San José, Costa Rica, since 1956

Dry Season Winds Feed Electricity Grid

Sixth in a Seven-Part Series On Energy in Costa Rica


Costa Rica’s trade winds roll in from the Caribbean coast, sweep through the Central Valley and climb the hills on the western side of the country’s northern plains. The currents meet the ridge of this western mountain range between the Arenal volcano and the Nicaraguan border, accelerate and rush out to the Pacific Ocean.

It is along this ridge in the cantón of Tilarán, in the province of Guanacaste, where the country’s winds are the strongest and most consistent. They can clock up to 180 kilometers per hour (111.85 mph), according to a recent issue of the magazine Proceedings of the National Academy of Sciences. And, naturally, most of Costa Rica’s grid-used wind energy is generated in this area.
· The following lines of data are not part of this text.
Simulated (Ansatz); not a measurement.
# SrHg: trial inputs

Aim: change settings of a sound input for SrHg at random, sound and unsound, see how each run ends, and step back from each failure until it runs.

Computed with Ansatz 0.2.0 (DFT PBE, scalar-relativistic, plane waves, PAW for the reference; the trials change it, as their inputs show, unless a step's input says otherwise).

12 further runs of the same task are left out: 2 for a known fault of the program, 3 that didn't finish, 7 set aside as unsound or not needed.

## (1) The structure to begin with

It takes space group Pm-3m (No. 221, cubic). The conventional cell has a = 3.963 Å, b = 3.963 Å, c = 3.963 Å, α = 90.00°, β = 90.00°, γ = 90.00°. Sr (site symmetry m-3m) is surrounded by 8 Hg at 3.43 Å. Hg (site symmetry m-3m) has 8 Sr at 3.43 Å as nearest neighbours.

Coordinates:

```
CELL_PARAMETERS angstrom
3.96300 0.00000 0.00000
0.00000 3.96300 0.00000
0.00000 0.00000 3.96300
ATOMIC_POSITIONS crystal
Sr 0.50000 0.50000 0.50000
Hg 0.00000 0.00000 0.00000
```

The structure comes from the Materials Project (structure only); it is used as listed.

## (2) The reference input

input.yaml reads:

Of the nation’s four large-scale wind farms, three are located along the Tilirán brink.

Only one of these plants – the Tejona Wind Power Project, built with financial assistance from the Dutch government – is under the control of the Costa Rican Electricity Institute (ICE), the government-controlled electricity monopoly.

Jay Gallegos, general manager of Mesoamerica Energy, a private company that built Costa Rica’s first large-scale wind farm, calls this gusty stretch of landscape Costa Rica’s “wind energy sweet spot.”

These four plants generate up to 70 million watts – or megawatts – of electricity at peak output and account for approximately three percent of the production of electricity in Costa Rica, according to the 2007 State of the Nation report.

But wind energy’s greatest asset in Costa Rica is its natural harmony with hydroelectric energy.

Hydroelectric plants are by far the nation’s largest producers of electricity. They produce close to 80 percent of the electricity the country consumes annually. But in the dry season (December to May), water levels behind dams drop, making hydroelectric energy less relaible. Fortunately, the dry months are also the windiest.

“This is why it’s so important, when you use renewable sources, to have a mix,” said Javier Orozco, director of integral expansion and electrical planning for ICE. “Wind and hydroelectric energy sources are not constant and neither (of those sources) will generate all the electricity we need, but they compliment each other very well.”

Stephen Yurica, a Costa Rican wind energy developer based in Tilarán, has been working toward building a wind farm in the nearby community of Los Angeles for the past seven years.

“The combination of wind and hydroelectric (energy) in this country is perfect,” Yurica said. “You don’t need any thermal energy.”

Yurica recently finalized the price for the energy his project will produce with Public Service Regulatory Authority (ARESEP), and he hopes to begin construction of this project within the next two years. The Tilawind Power Project, as it is called, would generate up to 20 megawatts of electricity.

Because of Costa Rica’s laws regarding the private generation of power, privately owned wind power plants cannot exceed 20 megawatts of output unless they are built under a Build-Operate-Transfer (BOT) agreement with ICE.

Under a BOT agreement, a private company may build a wind farm of any size but then it must transfer ownership of the plant to ICE after 20 years of operation.

Orozco said that the idea behind the law is to help the country maintain steady electrical production. Orozco reasoned that too many large companies, all with different equipment and feed-in systems, would make it difficult for maintenance crews to tend to a large-scale blackout.

But plant managers agree that a 20-megawatt farm is less than an ideal for overall efficiency.

“It’s not good for economy of scale,” Gallegos said. “You need to build bigger projects to dilute your costs.”

According from the American Wind Energy Association, construction of a wind farm can cost around $2 million per megawatt.

“They aren’t doing enough to promote wind energy in this country,” Gallegos said. “If you want a project that’s bigger than 20 megawatts, you have to buy the land, build the project and then hand the keys to ICE. Who is going to do that?”

Although it may seem to some like an unattractive venture, Juwi, a German energy company, is in the process of installing 50 megawatts of wind power in Miravalles, Guanacaste, under a BOT agreement with ICE. The company already has installed turbines with a generating capacity of 25 megawatts there, confident that the sale of the energy it produces will provide a return on its investment.

ICE is considering proposing legislation that would update the country’s private generation law and perhaps allow the construction of larger, private wind power plants, but so far these plans have not received much attention from ICE, the administration or legislators.

But for now, Cost Rica’s few wind turbines bear the standard of an industry that, in this country at least, has been slow to turn, despite favorable natural conditions. “Wind is a great source for energy. We want to continue exploring it as an option and working to install more plants,” Orozco said. “But we can’t forget that it’s not the only renewable source. It has its limits. It’s intermittent. We need to have a mix.”